Aberdeen is being pushed towards an economic collapse reminiscent of the demise of the coal industry, a new report has warned.
A paper published by the Jobs Foundation said there is a growing consensus between trade unions and energy bosses that current oil and gas policies risk decimating communities.
It called for the energy profits levy – or windfall tax – to be scrapped as soon as possible and for new North Sea exploration licenses to be granted.
In a foreword to the report, GMB Scotland secretary Louise Gilmour compared the current situation to pit closures in the 1980s.
“For those of us old enough to remember, this energy revolution is already resembling another, when sudden, savage pit closures 40 years ago only transitioned thriving mining communities into despair and dereliction,” she writes.
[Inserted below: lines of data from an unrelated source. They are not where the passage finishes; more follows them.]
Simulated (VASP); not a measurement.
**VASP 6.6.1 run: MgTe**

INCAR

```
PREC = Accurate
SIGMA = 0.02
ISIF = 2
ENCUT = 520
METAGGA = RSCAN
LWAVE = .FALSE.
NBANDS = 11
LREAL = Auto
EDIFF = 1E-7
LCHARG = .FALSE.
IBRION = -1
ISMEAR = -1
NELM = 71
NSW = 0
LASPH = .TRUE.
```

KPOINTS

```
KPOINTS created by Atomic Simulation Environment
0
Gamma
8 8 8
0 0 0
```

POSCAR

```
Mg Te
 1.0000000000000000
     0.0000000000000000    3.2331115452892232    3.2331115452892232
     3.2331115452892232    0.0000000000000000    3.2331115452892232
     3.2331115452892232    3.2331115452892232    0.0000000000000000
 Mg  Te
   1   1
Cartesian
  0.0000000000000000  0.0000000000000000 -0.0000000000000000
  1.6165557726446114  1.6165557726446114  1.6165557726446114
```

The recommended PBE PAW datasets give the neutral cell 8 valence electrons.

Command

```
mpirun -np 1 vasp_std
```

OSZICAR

Elsewhere, she told the report: “We will always need oil and gas. I mean, I don’t like Donald Trump, but he’s right about ‘drill, baby, drill’. We’ve got this whole reserve of oil and gas just off our coast that we should be using.”
The Jobs Foundation was set up by the lobbyist and Tory peer Lord Matthew Elliott and Georgiana Bristol in 2023 to champion the role of business as a force for good.
Its new report, written by the charity’s research director Nick Tyrone, argues the energy sector “stands on a cliff edge”, adding: “We are running out of time to save the energy sector – in Aberdeen, in Scotland, in the United Kingdom.”
It quotes research by Robert Gordon University, which previously warned the North Sea workforce could shrink by approximately 400 jobs – the same number lost as a result of the closure of the Grangemouth refinery – every two weeks for the next five years.
The report says ruling out new licences for North Sea drilling or exploration “has been a disaster for Scotland and, more specifically, Aberdeen”.
It calls for a “concrete” transition plan and describes the extension of the windfall tax until 2030 as “madness”. It also argues for a specific focus on Aberdeen.
“Aberdeen became the oil and gas capital of Europe because it was geographically located close to large deposits,” it says. “The jobs in the energy sector in Aberdeen will not be magically kept or restored as we transition to renewables – the same geographic pluses are not present in the same way.”
Bruce Ferguson, the finance director for Hunting PLC, a manufacturing firm that builds equipment for the energy sector, told the report: “There is a lack of stability, of trust in the Government of the UK. It was a bit of a throwaway comment, but one operator said to me recently about investing in the UK, ‘Yeah, we’re going to invest in oil and gas, but we’ll do it somewhere more stable, like Nigeria’. And he wasn’t joking. I thought, is that where we’ve got to?”
The energy company EnQuest said it had faced an effective tax rate of 120 per cent in the UK in 2022, and 113 per cent in 2023.
SNP Net Zero Secretary Gillian Martin said: “What is happening at present is that UK government policies, such as the energy profits levy are acting as a tax grab on Scotland’s energy and driving an accelerated decline of North Sea oil and gas.
“This is costing jobs and investment and placing a just energy transition and investment in all energy projects at risk. The levy is also having detrimental effect on the decommissioning of end of life oil and gas infrastructure- work that could provide jobs.
“That is why we continue to call on the UK government to urgently remove the EPL, to help ensure there is a just and fair transition from oil and gas to renewables that protects skills and delivers a pipeline of future investment, and does not create a cliff edge.
“We also continue to call on the UK government to approach decisions for North Sea oil and gas projects on a rigorously evidence-led, case by case, basis – with climate compatibility and energy security as key considerations.
“The Scottish government will continue to do all it can to support the energy workforce with the powers available to us. More than £120 million has already been invested in the North East through our Just Transition and Energy Transition Funds, to support the region’s transition to net zero.”
A spokesperson for the UK Department for Energy Security and Net Zero said: “Issuing new licences to explore new fields will not take a penny off bills, cannot make us energy secure, and will only accelerate the worsening climate crisis.
“We have set out a plan to build a prosperous and sustainable future for the North Sea, backed by record investment to grow clean energy industries, support the management of existing oil and gas fields for their lifespan and deliver the next generation of good jobs for North Sea workers.”